Some Reasoning That Makes Sense

I personally found Locke's writing much more tolerable than that of Descarte in my reading. This was mainly due to a better flow of logic I feel in Locke's writing, that Descarte seemed to lack. Locke made few assumptions in his work, instead, he followed reason and observations, whereas Descarte seemed to make assumptions first and then try to prove them.

I deeply enjoyed reading Locke's thoughts on ideas. What he conveys makes sense to me, and is in most senses sound and arguable. Sensation allows immediate thoughts, reactions you could say, while reflections allow you to process and learn what caused these sensations. This process gives knowledge as to how the world around us works, and how we can or can't do certain things. It just all seems very well thought-out in my opinion.

To me, Locke is a much better read than Descarte. Do you agree with Locke's logic regarding ideas?

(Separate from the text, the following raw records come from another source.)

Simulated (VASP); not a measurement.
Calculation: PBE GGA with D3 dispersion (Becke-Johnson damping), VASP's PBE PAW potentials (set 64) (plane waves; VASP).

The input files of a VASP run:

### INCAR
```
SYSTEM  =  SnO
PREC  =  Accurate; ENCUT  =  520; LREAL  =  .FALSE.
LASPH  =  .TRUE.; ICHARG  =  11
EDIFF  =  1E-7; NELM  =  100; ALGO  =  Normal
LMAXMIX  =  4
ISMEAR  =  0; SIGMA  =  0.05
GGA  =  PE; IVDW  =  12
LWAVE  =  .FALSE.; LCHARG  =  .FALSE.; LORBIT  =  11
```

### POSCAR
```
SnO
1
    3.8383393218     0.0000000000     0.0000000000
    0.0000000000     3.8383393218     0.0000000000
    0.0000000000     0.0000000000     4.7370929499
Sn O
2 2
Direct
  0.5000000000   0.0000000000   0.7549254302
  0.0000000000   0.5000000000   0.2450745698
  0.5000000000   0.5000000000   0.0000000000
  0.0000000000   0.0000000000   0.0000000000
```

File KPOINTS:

P.S. - Commented on Logan Turner and Jacob Clabo's posts

Comments

Jamie Peters said…
Personally, I believe that Locke wrote this book because of Descartes's writing. Descartes mentioned in his discourse that expounding upon the existence of thought would take up all of his book. Locke must have read his work and decided to stake his claim on it.
Locke is definitely good at providing a thorough explanation of his thoughts! He's one-hundred percent a writer, and it's evident throughout this entire essay. I would agree that Locke's thoughts make a lot of sense in the way that he explains them. I would disagree, though, that Descartes made assumptions and then tried to prove them. On the contrary, it seemed to me that he went back to ground zero and used reason and observations to build his worldview, just like Locke does in his essay. They just drew very different conclusions following the same method.